Reason: Failed on SRM put: Cannot Contact SRM Service. Error in srm__ping: SOAP-ENV:Client - CGSI-gSOAP: Error reading token data: Success; also failing to do 'advisoryDelete' on target.

Plan for next week - More of the same - check that size isn't an issue (hope not!)

Wednesday, January 10, 2007

Andrew has been pushing on with file transfer tests using the new site. The good news is that initial indicators are that we seem to be able to get much better rates: up to 650Mb/s incoming from Edinburgh.

However, he managed to provoke an MCE error twice on disk041 - so this server definately has bad memory.

Fortunately dpm-drain decided to start working (last time I tried to get data off this machine it failed with various bizarre errors) so it was very simple to move the 14GB of files off and remove this partition from the DPM. (Most of the data was dteam test dat, so fingers crossed there's been no corruption of the small number of pheno files.)

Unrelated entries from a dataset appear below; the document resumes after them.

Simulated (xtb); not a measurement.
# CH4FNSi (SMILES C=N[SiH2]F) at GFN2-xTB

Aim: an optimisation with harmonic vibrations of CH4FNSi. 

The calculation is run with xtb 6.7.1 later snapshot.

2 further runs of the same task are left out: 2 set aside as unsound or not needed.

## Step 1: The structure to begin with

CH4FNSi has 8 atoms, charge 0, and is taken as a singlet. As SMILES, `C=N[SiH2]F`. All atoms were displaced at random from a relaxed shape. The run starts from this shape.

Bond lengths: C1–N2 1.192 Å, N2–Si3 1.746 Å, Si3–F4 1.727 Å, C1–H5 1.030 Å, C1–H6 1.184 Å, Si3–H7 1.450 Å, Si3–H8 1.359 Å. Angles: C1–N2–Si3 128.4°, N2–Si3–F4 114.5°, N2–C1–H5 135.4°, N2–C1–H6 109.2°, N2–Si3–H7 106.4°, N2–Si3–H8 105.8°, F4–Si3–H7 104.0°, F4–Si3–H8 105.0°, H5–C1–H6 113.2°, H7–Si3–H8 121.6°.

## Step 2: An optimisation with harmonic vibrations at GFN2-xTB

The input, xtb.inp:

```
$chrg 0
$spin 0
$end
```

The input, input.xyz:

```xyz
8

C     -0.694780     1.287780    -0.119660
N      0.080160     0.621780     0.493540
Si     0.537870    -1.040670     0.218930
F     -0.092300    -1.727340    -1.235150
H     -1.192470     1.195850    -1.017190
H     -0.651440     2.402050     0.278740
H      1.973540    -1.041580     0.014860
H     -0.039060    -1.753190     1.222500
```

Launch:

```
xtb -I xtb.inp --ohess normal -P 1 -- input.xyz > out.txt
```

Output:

ClusterVision have been informed and David is working on a reliable way of triggering these errors so that we can test machines before they go back into production.
After updating to the latest gLite release (r11) on the old scotgrid site, the site started to fail JS with the much maligned message "Unspecified job manager error".

It turned out to be the classic WN cannot ssh back to CE to transfer job output. After a bit of poking around and playing I decided that for a site which has just 48 hours of run time left before it gets shut down it was just not worth the hassle of trying to debug this - so I have closed the queues and put the site into downtime, where it can languish until it is withdrawn on Friday.

Farewell, scotgrid-gla!
Happy New Year ScotGrid!

Despite running unattended over the Christmas holidays, ScotGrid sites were by-and-large available.

From 2006-12-20 to 2007-01-03 SAM status for each site was:

ScotGRID-Edinburgh: SAM test pass rate 241/338 = 71.3%
(Failures: JS 3, RM 94)
scotgrid-gla: SAM test pass rate 324/338 = 95.8%
(Failures: JS 4, RM 10)
UKI-SCOTGRID-DURHAM: SAM test pass rate 318/338 = 94.1%
(Failures: JS 6, RM 14)
UKI-SCOTGRID-GLA: SAM test pass rate 328/338 = 97.0%
(Failures: JS 1; RM 9)


Looking at the JS and RM failures for everyone except Edinburgh these seem to be at the level of grid flakiness caused by higher level services failing or timing out (e.g., RM test times out, BDII fails to respond, etc.). So our only significant problem was issues with Edinburgh's dCache, which did seem to be unreliable.

Any comments Greig? Did you have to intervene?